As part of the Office of Management and Budget’s (OMB) 2017 Compliance Supplement (used by independent auditors to test the Student Financial Aid Cluster) to federal audit requirements, the Department of Education (ED) recently announced that it will pursue an annual audit mandate for FY17. The policy does not apply to FY16. ED began reaching out to educational institutions and their auditors earlier this month to hold “listening” meetings to go over the Compliance Supplement and identify potential improvements to be made.

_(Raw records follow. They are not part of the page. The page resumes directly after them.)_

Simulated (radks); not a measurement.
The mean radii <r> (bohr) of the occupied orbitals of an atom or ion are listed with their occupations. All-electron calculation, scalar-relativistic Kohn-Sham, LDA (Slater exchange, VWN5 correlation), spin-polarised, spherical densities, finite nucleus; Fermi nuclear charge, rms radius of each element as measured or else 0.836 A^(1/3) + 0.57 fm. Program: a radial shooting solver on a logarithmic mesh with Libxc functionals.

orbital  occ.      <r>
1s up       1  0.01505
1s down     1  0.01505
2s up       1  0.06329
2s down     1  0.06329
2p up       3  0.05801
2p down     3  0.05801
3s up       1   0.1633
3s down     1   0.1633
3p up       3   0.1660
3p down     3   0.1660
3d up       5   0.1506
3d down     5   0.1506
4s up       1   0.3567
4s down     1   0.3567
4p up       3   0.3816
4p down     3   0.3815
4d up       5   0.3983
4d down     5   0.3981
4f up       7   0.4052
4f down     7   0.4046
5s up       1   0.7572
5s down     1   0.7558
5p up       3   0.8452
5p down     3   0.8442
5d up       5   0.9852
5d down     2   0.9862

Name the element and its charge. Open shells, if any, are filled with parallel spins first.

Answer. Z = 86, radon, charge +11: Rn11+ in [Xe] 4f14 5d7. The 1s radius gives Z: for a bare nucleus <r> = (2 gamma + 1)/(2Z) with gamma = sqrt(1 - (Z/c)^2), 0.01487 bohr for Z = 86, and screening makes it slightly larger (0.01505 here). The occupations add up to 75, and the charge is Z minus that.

ED issued a Notice of Proposed Rulemaking (NPRM) in June of 2016 that outlined proposed regulations for both for profit and private institutions. The proposed regulations would introduce new financial responsibility indicators beyond the current composite score requirements. If indicators are triggered, the regulations would demand colleges and universities obtain letters of credit or provide other surety and extensive disclosures to enrolled and prospective students. NACUBO has many concerns with the new regulations; one being that they would penalize nonprofit colleges and universities for circumstances that are unrelated to student outcomes and not indicative of potential risk to the federal government.  Other concerns, summarized in NACUBO’s response document, were submitted to ED in August 2016. See below for some of the most pressing concerns:

  1. Unreasonably short reporting timelines.
  2. Disclosure requirements based upon the faulty triggers could threaten enrollment, donor relationships, and access to capital.
  3. Accounting term usage and materiality thresholds that are not in line with, nor can logically be applied to, nonprofit institutions.

On Aug. 2, the Department of Treasury and the IRS published a Notice of Proposed Rulemaking (NPRM) that revise the rules from the PATH Act for reporting qualified tuition and related expenses under section 6050S on the Form 1098-T “Tuition Statement”. The proposed rulemaking also conforms the regulations to the changes made to section 6050S by the Protecting Americans from Tax Hikes Act of 2015. The proposed regulations affect certain higher educational institutions required to file Form 1098–T and taxpayers eligible to claim an education tax credit. The regulations would now require Form 1098-T reporting for groups of student populations for whom institutions have not previously been required to report (e.g., nonresident aliens, individuals whose qualified tuition and related expenses are paid entirely with scholarships, individuals whose qualified tuition and related expenses are paid under a formal billing arrangement).